July 6, 2016 By Koen Van Impe 4 min read

Blockchain technology has become one of the hottest trending topics within the computer world in the last couple years. The public has primarily come in contact with blockchains through the use of bitcoins, but there’s more to blockchains than cryptocurrency.

What Is Blockchain Technology?

What is a blockchain? Very simply put, a blockchain is a database that maintains a continuously growing set of data records. It is distributed in nature, meaning that there is no master computer holding the entire chain. Rather, the participating nodes have a copy of the chain. It’s also ever-growing — data records are only added to the chain.

A blockchain consists of two types of elements:

  • Transactions are the actions created by the participants in the system.
  • Blocks record these transactions and make sure they are in the correct sequence and have not been tampered with. Blocks also record a time stamp when the transactions were added.

What Are Some Advantages?

The big advantage of blockchain is that it’s public. Everyone participating can see the blocks and the transactions stored in them. This doesn’t mean everyone can see the actual content of your transaction, however; that’s protected by your private key.

A blockchain is decentralized, so there is no single authority that can approve the transactions or set specific rules to have transactions accepted. That means there’s a huge amount of trust involved since all the participants in the network have to reach a consensus to accept transactions.

Most importantly, it’s secure. The database can only be extended and previous records cannot be changed (at least, there’s a very high cost if someone wants to alter previous records).

How Does It Work?

When someone wants to add a transaction to the chain, all the participants in the network will validate it. They do this by applying an algorithm to the transaction to verify its validity. What exactly is understood by “valid” is defined by the blockchain system and can differ between systems. Then it is up to a majority of the participants to agree that the transaction is valid.

A set of approved transactions are then bundled in a block, which gets sent to all the nodes in the network. They in turn validate the new block. Each successive block contains a hash, which is a unique fingerprint, of the previous block.

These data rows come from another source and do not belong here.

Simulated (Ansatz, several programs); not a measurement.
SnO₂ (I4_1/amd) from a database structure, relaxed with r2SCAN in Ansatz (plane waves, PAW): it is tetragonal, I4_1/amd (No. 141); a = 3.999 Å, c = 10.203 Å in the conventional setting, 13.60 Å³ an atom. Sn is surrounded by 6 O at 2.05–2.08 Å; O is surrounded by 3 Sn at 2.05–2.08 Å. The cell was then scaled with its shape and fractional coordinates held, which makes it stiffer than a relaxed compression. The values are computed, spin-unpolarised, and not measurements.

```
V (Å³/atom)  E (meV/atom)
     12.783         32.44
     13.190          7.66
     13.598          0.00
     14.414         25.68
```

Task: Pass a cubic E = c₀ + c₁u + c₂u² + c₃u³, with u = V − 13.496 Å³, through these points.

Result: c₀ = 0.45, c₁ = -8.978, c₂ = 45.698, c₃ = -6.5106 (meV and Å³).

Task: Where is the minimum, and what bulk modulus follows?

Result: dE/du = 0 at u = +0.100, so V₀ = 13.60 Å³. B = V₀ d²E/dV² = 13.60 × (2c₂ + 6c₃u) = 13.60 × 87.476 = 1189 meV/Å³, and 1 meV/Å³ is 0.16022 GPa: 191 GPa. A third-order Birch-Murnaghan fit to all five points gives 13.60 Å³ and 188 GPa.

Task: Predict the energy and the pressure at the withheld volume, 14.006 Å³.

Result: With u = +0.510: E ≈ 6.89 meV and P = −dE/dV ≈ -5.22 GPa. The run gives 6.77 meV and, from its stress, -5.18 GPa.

Different Types of Blockchains

There are two main types of blockchains:

  • In a public blockchain, everyone can read or write data. Some public blockchains limit the access to just reading or writing. Bitcoin, for example, uses an approach where anyone can write.
  • In a private blockchain, all the participants are known and trusted. This is useful when the blockchain is used between companies that belong to the same legal mother entity.

Practical Implementations of Blockchain Technology


One of the most well-known implementations of the blockchain technology is bitcoin, a digital payment system.

Bitcoin technology is used for various valid transactions and payments, but the bad guys have also made use of it. Many recent forms of ransomware request victims pay a certain number of bitcoins to get their files unlocked. We’ve also seen bitcoin being used in various extortion schemes. For example, attackers threaten to launch a distributed denial-of-service (DDoS) attack if you don’t pay ransom in bitcoin.

There’s not a single instance that controls bitcoins. The distributed nature of the technology allows for a decentralized ecosystem. Because bitcoins deal with real payments and there’s no physical coin, it’s also important that participants are not able to spend the money more than once or undo a payment once the service has been received. The system also must ensure users cannot spend money that doesn’t belong to them. All of this is provided by the underlying technology, together with some extras.


But bitcoin isn’t the only system that employs blockchains. Ethereum is a system for building decentralized applications that uses blockchains. These applications then perform transactions according to certain rules, called a contract. Don’t look at this as a legal contract — it’s merely a trigger for an application to carry out code when it receives a transaction. That makes a great solution for the Internet of Things (IoT).

Let’s look at a practical example: You have storage space you’d like to put up for rent. In a traditional model, you have to employ a third party that handles the payment. Most of the time, this requires you to give some sort of fee to that middleman.

With the new solutions on Ethereum, you can imagine a situation in which the lock to the storage space only opens when a transaction has been performed (the payment by your customer, directly to you). Once the space is no longer needed, the customer can relock your space, and that transaction automatically triggers a new payment (maybe including some costs for cleanup, etc.).

There is still payment involved, but you no longer need to pay a fee to a third party. The use of the service is all handled by what’s called a smart contract.

Cutting Out the Middleman

In the traditional banking world, you still have to pay some sort of fee to banks handling your money. With blockchain technology this could be removed, reducing the global cost for conducting financial transactions. But not everyone agrees that removing the middleman entirely is feasible.

A report published by the SWIFT Institute argued that the technology does not entirely remove the need for third parties, even if it demands a “substantial re-engineering of business processes across multiple securities market firms.” However, this should be put in context since SWIFT provides a network for secure and reliable financial transactions.


Although blockchain technology is not that new of a technology, the practical implementations that go beyond the traditional digital payment system are still relatively young.

The IoT requires us all to solve a lot of new challenges. Providing technologies that allow for secure, fast transactions between the participants in that new world is just one of those obstacles. The traditional model of having a mediator between service and user must evolve.

As with all new technologies, these will also introduce their own set of security issues. Large-scale attacks on smart contracts have yet to materialize, but we’ve already seen the first reports on vulnerabilities that could lead to them. Don’t be afraid of new technologies, but use common sense when you adopt them in your environment.